Higher activity levels undertaken in the energy sector drove its revenue up by 110 per cent to A$65.2 million from A$31 million in FY2024.
Meanwhile, lower activity levels meant that its revenue for its resources sector fell 26.8 per cent to A$641.2 million, and that for its infrastructure, marine and defence segment declined 17.3 per cent to A$104.2 million.
However, gross profit for the latter increased by 100.4 per cent due to the timing of profit recognition from the completed Boorloo Bridge project, noted the group.
Civmec said: “Whilst the group continues to maintain its strong relationship with long-term customers, the previously observed shift in market conditions has eventuated, resulting in delays to key project awards and rescheduling of project timelines impacting activity levels in H2 FY25 and H1 FY26.
“Despite this, tendering activity remains strong, and market outlook is improving, with indications that activity levels will increase in H2 FY26.”
Earlier in June, Civmec announced its purchase of Luerssen Australia from Naval Vessels Luerssen Australia for A$20 million in cash, funded by the group’s existing cash reserves.
As at Jul 1, 2025, it had successfully completed the acquisition, which is expected to boost activity within its infrastructure and defence segments, it noted.

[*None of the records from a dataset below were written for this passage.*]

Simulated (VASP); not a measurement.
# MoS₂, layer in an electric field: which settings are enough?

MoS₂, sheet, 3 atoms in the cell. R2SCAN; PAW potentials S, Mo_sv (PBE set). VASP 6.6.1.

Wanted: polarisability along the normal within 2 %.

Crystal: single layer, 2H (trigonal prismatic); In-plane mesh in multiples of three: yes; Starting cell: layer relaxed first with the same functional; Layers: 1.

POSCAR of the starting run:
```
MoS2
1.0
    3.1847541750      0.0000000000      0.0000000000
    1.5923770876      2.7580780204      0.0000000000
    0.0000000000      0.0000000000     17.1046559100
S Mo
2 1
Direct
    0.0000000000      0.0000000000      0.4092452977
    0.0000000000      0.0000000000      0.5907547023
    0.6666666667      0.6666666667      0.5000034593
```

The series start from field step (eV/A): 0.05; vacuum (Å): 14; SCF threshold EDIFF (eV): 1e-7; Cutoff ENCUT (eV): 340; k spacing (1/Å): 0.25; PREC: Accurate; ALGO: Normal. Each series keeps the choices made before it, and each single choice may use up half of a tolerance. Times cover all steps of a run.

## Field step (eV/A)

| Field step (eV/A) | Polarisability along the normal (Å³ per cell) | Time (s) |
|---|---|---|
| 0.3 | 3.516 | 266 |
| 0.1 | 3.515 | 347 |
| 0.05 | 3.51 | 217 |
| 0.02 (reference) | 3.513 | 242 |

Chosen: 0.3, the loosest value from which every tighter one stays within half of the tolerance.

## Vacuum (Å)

Within its balance-machine business unit, the group also observed positive market conditions with an increase in interest and client engagement, said the financial statement.
The company continues to focus on maintaining a strong pipeline of tendering activities and exploring new revenue streams to ensure sustained growth and profitability, it added.
Shares of Civmec closed Thursday at S$0.945, up S$0.005 or 0.5 per cent, before the announcement.